Miami's Christian Yelich turned on an inside two-seam fastball and sent it halfway up the right field seats against Locke in the second inning. No Marlins hitter reached second base against the starter the rest of the way.
"I guess when damage is done, it's better that it's done quick. I just tried to get in a groove and stay in a groove for as long as I can," Locke said. "Guys are going to put balls in play. Guys are going to get hits. You try to limit as much as you can and try to put the ball on the ground. I think we did a pretty good job."
Locke threw seven innings and matched a season best with seven strikeouts, doing so without walking a batter. Three of the six hits he allowed came in the first inning, and even on Yelich's homer, catcher Russell Martin said, "it wasn't over the middle of the plate. You have to give some credit to the hitter, no question."
The 26-year-old Locke was pleased with his outing because he got stronger as the game went along. His manager shared those sentiments.
"It's as well as he's pitched all year, from the end of the third through the seventh," Clint Hurdle said. "All his pitches were working."
A big first inning from the Bucs' bats allowed Locke to pitch with the lead the rest of the game. The first four Pirates who stepped to the plate against Marlins starter Tom Koehler came around to score.
Josh Harrison -- who went 3-for-4 and extended his hitting streak to 10 games -- started the frame with a double down the third-base line. Koehler then loaded the bases with walks to Gregory Polanco and Martin, and Ike Davis gave the Pirates the lead with a ground-rule double.
"It was nice to answer back after they scored the first run in the first inning," Martin said. "Our starters appreciate it. It gives us a little breathing room."
Like Locke, Koehler settled down as the game progressed. He allowed just two hits in his final five innings and had a stretch in which he retired 10 of 11 hitters. But the one poor inning was enough for Koehler to pick up his eighth loss.
"They're a very good fastball-hitting club," the righty said. "Any time you walk two guys in one inning and give up a double, it's going to end up being a tough inning."
Once the Pirates got the Marlins' bullpen, their offense woke back up.
Their three-run seventh inning started with a one-out single by none other than Locke, who got the at-bat due to a slim bench. Three batters later, Martin sent an RBI single to left-center off reliever Mike Dunn, and pinch-hitter Gaby Sanchez followed with a two-run double.

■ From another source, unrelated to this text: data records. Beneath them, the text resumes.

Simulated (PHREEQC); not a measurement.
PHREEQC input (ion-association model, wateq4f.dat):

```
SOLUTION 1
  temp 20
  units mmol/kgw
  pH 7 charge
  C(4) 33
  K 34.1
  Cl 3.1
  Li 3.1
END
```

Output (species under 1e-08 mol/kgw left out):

The Pirates made the most of their opportunities. In the two innings they scored, they had seven hits and 11 men on base. In the six innings they didn't, they had two hits and three baserunners.
"It always plays better when you can put up crooked numbers," Hurdle said. "We got good at-bats from start to finish in the first. Guys hit the ball that was pitched, we had good looks, we capitalized on the two walks. And later on, Russell sparked us and Gaby was able to put one over [right fielder Giancarlo] Stanton's head."
Pittsburgh's relievers picked up where Locke left off. After being unavailable Tuesday, Tony Watson tossed a perfect eighth with two strikeouts.
Mark Melancon threw a scoreless ninth, allowing a two-out single to Marcell Ozuna. The hit gave the Marlins their first baserunner since Jeff Baker singled against Locke in the third and snapped a streak of 18 consecutive outs for Pirates pitchers.